What can I achieve with it?

This is a far better question than 'what can it do for me?' Whether you use Runes, Tarot, the I Ching - or indeed consult a psychic or a reader - the power actually to bring about change stays with you. The I Ching is simply an oracle: it answers your questions. Its answers bring you into contact with something fundamental and unchanging, but at the same time absolutely, vividly connected to your present situation. It brings deeper insight - and that in turn empowers you to make changes for the better.

I have seen the I Ching help to bring harmony to relationships, and deepen and strengthen spiritual practice, reassuring or challenging as the need arises. It's also been known to guide lawyers through important cases, offer very practical business advice, and help with investment decisions. I know that this sounds like an extraordinary range of subjects, but I have a feeling that we respond in this way only because we have lost the connection between everyday life and spiritual practice. The I Ching restores this - which is one reason why it is so constantly stimulating and challenging to consult.

In practice, I have found that most people value the I Ching for its ability to help in their relationships. Its answers are extraordinarily sensitive to the nuances of human interactions - in business and friendship as well as love. This is not the same as the 'genuine clairvoyant psychic will find you your soulmate' type of thing! Used with sincerity and respect for the other person's privacy (very important!) the I Ching can bring greater understanding of the other person's feelings and how the situation looks from their perspective. You can be better prepared for the challenges ahead, and negotiate current problems successfully. This is probably the area in which I've gained most from the I Ching myself - including a valuable friendship that was well on the way to becoming enmity before I asked how to rescue it!

Can it predict the future?

I have found that the I Ching can answer my questions about anything that is, at least within the limits of my own understanding. So I'd expect a reading to give me a good idea of, for example, the likely outcome of an election, assuming that most people had already decided which way to vote. This looks like predicting the future, but it works through the I Ching's unparalleled insight into the present. We are free individuals, so neither the I Ching nor any power on earth can predict what we'll decide before we decide it.

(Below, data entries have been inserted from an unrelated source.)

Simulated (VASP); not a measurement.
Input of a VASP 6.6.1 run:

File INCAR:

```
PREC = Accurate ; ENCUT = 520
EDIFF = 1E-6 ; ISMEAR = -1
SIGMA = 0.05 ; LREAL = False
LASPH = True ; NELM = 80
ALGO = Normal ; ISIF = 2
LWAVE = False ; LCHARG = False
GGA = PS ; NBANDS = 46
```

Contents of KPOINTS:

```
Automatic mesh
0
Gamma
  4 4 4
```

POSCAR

What the I Ching does do - and this is an enormous help - is to tell you what challenges and opportunities you are likely to face if you take a particular path, and how you can negotiate the obstacles you meet. This is the opposite of 'fortune telling'. Being told what will happen, as if your own choices had nothing to do with the outcome, is deeply disempowering. The I Ching tells people what effects their choices will have, and helps them to develop strategies to achieve their goals.

The danger with any form of divination is that the user starts to consult it for every decision, or tries to use it to take the responsibility of decision away from them. The I Ching gives that responsibility straight back! 'If you have no place to go,' it might say, 'it's fortunate to come back. If you have a direction to go, it's fortunate to set out at daybreak.' Or 'the first consultation is informative; the second and third create confusion.' In its kindly but decidedly blunt way, the I Ching cares for the people who use it.

How do you learn it? What's the first step?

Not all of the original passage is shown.